Let’s face it. Dwight Howard and Mike D’Antoni are like oil and water.
D’Antoni’s seven second-or-less offense doesn’t compliment Howard’s low post game. If the Los Angeles Lakers decide to keep D’Antoni, Lakers’ General Manager Mitch Kupchak will need to build a roster featuring guards and three-point shooters.
The stubborn D’Antoni, who I considered to be an average coach at best, apparently doesn’t know how to adapt his coaching style for the current players on the roster. If the Lakers sign Howard to the five years and $118 million max contract, why wouldn’t they want a coach who will maximize Howard’s strengths?
Howard wanted Phil Jackson after the firing of Mike Brown, but his request was vehemently ignored. This is how you treat a your franchise player? I hope not. Jackson clearly understands the primary advantage of the Lakers — their size. It’s a really simple offensive concept to comprehend — pound the ball down low to Howard and Pau Gasol, and run the offense through the two seven-footers. And when Kobe Bryant returns to action, hopefully he still will be able close out games when called upon.
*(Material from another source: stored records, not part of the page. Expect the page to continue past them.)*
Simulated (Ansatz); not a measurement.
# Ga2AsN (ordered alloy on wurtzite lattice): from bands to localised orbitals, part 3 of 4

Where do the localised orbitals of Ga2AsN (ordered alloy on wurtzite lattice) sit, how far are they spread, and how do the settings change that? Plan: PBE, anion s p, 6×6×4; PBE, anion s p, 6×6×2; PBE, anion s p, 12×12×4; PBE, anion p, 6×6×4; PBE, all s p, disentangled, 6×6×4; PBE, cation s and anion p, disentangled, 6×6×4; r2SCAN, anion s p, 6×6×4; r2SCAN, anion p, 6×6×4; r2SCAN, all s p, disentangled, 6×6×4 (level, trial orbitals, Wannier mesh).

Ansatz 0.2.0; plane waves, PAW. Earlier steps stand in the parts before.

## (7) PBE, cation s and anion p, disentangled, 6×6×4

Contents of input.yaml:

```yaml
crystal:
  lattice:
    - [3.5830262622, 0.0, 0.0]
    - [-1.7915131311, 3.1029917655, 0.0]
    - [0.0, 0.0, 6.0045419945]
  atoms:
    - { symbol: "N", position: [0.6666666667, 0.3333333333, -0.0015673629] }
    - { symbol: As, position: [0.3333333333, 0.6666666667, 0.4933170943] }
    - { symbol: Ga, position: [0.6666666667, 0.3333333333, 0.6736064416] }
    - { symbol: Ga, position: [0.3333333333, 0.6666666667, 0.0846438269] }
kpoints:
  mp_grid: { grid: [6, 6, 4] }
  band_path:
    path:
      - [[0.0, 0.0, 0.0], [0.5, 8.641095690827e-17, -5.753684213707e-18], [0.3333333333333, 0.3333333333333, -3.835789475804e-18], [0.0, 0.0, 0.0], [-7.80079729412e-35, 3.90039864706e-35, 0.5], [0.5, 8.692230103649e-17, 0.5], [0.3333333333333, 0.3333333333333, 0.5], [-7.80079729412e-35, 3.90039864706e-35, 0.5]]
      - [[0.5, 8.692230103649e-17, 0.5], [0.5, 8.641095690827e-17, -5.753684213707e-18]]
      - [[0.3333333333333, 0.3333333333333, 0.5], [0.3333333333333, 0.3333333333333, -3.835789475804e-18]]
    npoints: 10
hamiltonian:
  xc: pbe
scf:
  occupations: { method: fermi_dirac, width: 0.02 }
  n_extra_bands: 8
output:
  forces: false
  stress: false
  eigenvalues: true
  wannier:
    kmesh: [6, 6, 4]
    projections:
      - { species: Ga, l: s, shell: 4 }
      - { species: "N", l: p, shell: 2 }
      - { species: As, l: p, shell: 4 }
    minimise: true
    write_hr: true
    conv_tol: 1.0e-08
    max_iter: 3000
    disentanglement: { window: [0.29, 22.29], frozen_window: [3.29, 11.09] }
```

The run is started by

If the Lakers truly want to contend for a championship next year, they will need both Kobe Bryant and Dwight. Howard, obviously disappointed, declared this season a “nightmare.” However, he still managed to average 17 points and 12 rebounds per game. Keep in mind, Howard played with a surgically repaired back and a lorn labrum.
D’Antoni is clearly not the answer. Not only has D’Antoni never been to the NBA Finals, he had a losing record of 121-167 with the New York Knicks and barely squeaked in the playoffs in his first year with Los Angeles. Outside his heyday when he coached Steve Nash on the Phoenix Suns, D’Antoni’s gimmick-type offense hasn’t had much success lately.
The most important decision the Los Angeles Lakers will need to make this offseason will decide which direction the team must go. If I were running this team, I would cut bait with both of them. Neither bleed gold and purple. Howard can’t handle the pressure of bringing a championship to L.A. and D’Antoni is not an elite coach.